2 Fight Platinum & Square’s CEO’s

Another aspect of the C3C1D119440927 DLC is that it included some extra boss fights. At the end of the all the Colosseum trials, you are able to go back to the Flooded City arena and choose to fight both the CEO of Platinum Games and Square Enix.

It’s also worth noting that, in order to start said fight, you have to talk to a specific NPC in the arena and confirm 3 times that yes, and you want to fight you-know-who. After confirming, you are also told this fight can ruin the immersion of the game, in which you have to respond “immersion schmmersion” in order to begin. Try to be at least level 85; these fights are by far the hardest in the game.

1 Antagonist Connected To The Cult From Drakengard

It’s up for debate who the true “antagonists” of NieR: Automata are, but we do know that after Adam and Eve enter the scene, they oppose our characters every step of the way.
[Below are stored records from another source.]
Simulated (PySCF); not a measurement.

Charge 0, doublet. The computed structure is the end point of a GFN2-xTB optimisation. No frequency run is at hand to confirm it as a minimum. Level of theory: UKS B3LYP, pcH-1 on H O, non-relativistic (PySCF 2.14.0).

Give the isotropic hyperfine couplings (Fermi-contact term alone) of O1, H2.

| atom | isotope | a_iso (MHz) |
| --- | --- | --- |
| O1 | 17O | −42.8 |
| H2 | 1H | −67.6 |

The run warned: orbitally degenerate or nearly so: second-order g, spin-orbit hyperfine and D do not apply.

Interestingly, the designs for Adam and Eve were actually released well before the game came out, and a few lore nerds noticed that the tattoo’s Eve sports when angered is also seen in another Taro game. In the Drakengard series, the penultimate big bads are called “The Watchers” and are literal interdimensional beings. Well, humans that worship these “Gods” are called the “Cult of the Watchers” and Eve’s ink shares their symbol.